Now, only 6 records are returned.

Started the test several times. The results are similar

Another run:

22.04.(19:30:05) INFO-> select from ( select from pagination  order by col2 ) where @rid > #-1:-1 limit 10
["#29:18", "#31:18", "#30:9", "#30:22", "#32:1", "#30:13", "#30:2", "#26:18", "#29:16", "#28:15"]
[2, 2, 4, 18, 26, 31, 47, 51, 58, 65]
22.04.(19:30:05) INFO-> select from ( select from pagination  order by col2 ) where @rid > #-1:-1 limit 10
22.04.(19:30:05) INFO-> select from ( select from pagination  order by col2 ) where @rid > #28:15 limit 10
["#29:18", "#31:18", "#30:9", "#30:22", "#32:1", "#30:13", "#30:2", "#29:16", "#28:19", "#32:13"]
[2, 2, 4, 18, 26, 31, 47, 58, 65, 68]
22.04.(19:30:05) INFO-> select from ( select from pagination  order by col2 ) where @rid > #-1:-1 limit 10
22.04.(19:30:05) INFO-> select from ( select from pagination  order by col2 ) where @rid > #28:15 limit 10
22.04.(19:30:05) INFO-> select from ( select from pagination  order by col2 ) where @rid > #32:13 limit 10
[70, 81, 151, 260, 299, 375, 443, 500, 515, 843]
["#32:23", "#32:15", "#32:24", "#32:17", "#32:14", "#32:20", "#32:21", "#32:22", "#32:16", "#32:18"]

Its definitely no reliable pagination.

I wonder, what causes the missleading results.

(if needed, I can provide the rspec-testfile suitable for ActiveOrient)

#7

I’m believe the nested select may be part of the problem. Try without, as in:
select from pagination where @rid > #-1:-1 limit 10

This should return the first 10 rows, in RID order (which is also the default sort order if none is specified). Your second select can use the last RID returned. I would expect this to work. You can also do this:
select from pagination where col2 > 0 order by col2 limit 10

I would also expect this to work, because it uses col2 in the where and order clauses (same as using @rid), and is still only referring to a single property.

But if you try this using two properties (both included in the where and order clauses, with or without a compound index), it will not return useful data (in fact, very similar to what you’re seeing from your tests).

#8

The subquery aimes to respect the given index. You can order the columns the way you want and operate with the result-set. This is subject for pagination and should work as described in the docs. That was the plan.

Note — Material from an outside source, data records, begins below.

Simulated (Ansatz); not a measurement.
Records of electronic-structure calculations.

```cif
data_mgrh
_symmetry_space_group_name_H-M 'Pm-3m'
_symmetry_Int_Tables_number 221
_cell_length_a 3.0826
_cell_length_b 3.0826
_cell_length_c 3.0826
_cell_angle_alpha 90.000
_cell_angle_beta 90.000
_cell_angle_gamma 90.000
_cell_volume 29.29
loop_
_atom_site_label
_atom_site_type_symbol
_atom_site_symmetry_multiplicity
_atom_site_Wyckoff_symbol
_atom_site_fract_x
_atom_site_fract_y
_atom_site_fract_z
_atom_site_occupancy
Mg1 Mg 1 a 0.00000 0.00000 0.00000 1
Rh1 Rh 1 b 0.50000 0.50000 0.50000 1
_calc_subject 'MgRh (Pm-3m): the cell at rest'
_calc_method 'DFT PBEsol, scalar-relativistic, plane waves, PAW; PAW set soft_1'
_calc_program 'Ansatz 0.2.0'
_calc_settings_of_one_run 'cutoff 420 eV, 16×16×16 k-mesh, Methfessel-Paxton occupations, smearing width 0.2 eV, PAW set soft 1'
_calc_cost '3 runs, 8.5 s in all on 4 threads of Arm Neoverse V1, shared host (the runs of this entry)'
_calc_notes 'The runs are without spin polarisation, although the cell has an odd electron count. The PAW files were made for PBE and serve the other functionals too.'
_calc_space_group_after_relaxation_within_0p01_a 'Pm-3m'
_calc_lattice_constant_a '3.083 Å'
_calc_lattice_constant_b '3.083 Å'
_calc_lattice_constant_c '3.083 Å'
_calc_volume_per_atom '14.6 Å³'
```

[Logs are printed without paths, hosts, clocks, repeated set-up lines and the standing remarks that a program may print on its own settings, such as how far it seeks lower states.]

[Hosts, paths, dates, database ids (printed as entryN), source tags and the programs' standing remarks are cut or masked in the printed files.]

However, changing the scope, ie dropping the subquery layer does not change anything.

#9

Interesting. So two questions:

  1. Does the subquery approach not run the entire subquery first and then select a subset of it? Or is the query optimizer smart enough to reduce the number of reads performed by the subquery? If not, then this would seem to be a very expensive paging method for large numbers of records.

  2. Based on what you’re seeing with either query syntax, do you agree that pagination is “broken”?

PS - I get identical results with ODB 2.2.x and 3.0.x.

#10

Hi,
theoretically, one could query the index.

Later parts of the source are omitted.